Readers of WMExperts and of our iPhone site, Phone different know that the iPhone isn't exactly a mystery to yours truly. I am sub/co-host to the Phone different podcast and have chimed in over at Phone different with the occasional review from time to time. I've also put up several smackdown-y articles comparing the iPhone to Windows Mobile in various ways here at WMExperts:

Yet I've never made the iPhone my only device, dependent on it for all things from entertainment to productivity. I'm three days into doing just that for the Smartphone Round Robin and it's going, well, pretty darn well. Read on for my initial thoughts, feelings, gripes, jabs, and raves on the iPhone.

Hardware

The iPhone is quite possibly the most impressive piece of mobile hardware I've even laid my hands on. Apple's decision to exclude a physical keyboard and a removable battery -- while not something I am particularly happy about -- means that they were able to make the iPhone a single, solid piece. It's “singular” in a way that no other smartphone is. With other devices, you can pretty much identify “parts” and “pieces” that make up the phone, but the iPhone is an “object” in a way that's difficult to describe.

The effect isn't too difficult to describe, though, it makes the iPhone a very appealing device. I personally find it a touch taller than I'd like, but I'm also very impressed by how thin it is - I don't know that I've ever owned a touchscreen device this thin.

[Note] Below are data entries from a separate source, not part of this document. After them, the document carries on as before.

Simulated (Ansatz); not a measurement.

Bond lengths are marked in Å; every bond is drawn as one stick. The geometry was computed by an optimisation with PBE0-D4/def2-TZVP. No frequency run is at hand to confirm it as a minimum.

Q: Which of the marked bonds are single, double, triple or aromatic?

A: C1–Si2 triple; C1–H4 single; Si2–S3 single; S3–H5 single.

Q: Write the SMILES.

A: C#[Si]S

In addition to making the iPhone “singular” and thin, Apple has also added oft-discussed hardware innovations to the device. The proximity sensor, which turns off the screen when it's held up to your face, works flawlessly. The accelerometer, which tells the iPhone when it's time to rotate the screen, is a little buggier for me, but I have no complaints about it. It doesn't seem to work properly when the iPhone is “flat” and I occasionally find myself twisting the iPhone quickly to get the accelerometer to “take.”

Last, but not least, the screen is gorgeous. The pixel density of the 320x480 screen is superb and I love that it's scratch-resistant glass. The multi-touch touchscreen sensor is also very responsive and although I don't find the two-finger stuff blows me away, it is pretty fun to use. The only downside is that there are a few operations that pretty much require two hands (specifically tight-zooming in the browser and photos).

The Soft-Keyboard

I'm doing alright with the soft-keyboard on the iPhone. Apple's spell-check, “trust the magic” word guessing scheme is actually pretty good. However, when I really get moving on the keyboard it often fails me, sometimes spectacularly. The real hassle with the soft keyboard is that you'll always need to look at the keys a bit more than you do with a physical keyboard. I don't think I (or anybody) will ever develop muscle memory with the iPhone like we do with physical buttons. I could be wrong, but I doubt it.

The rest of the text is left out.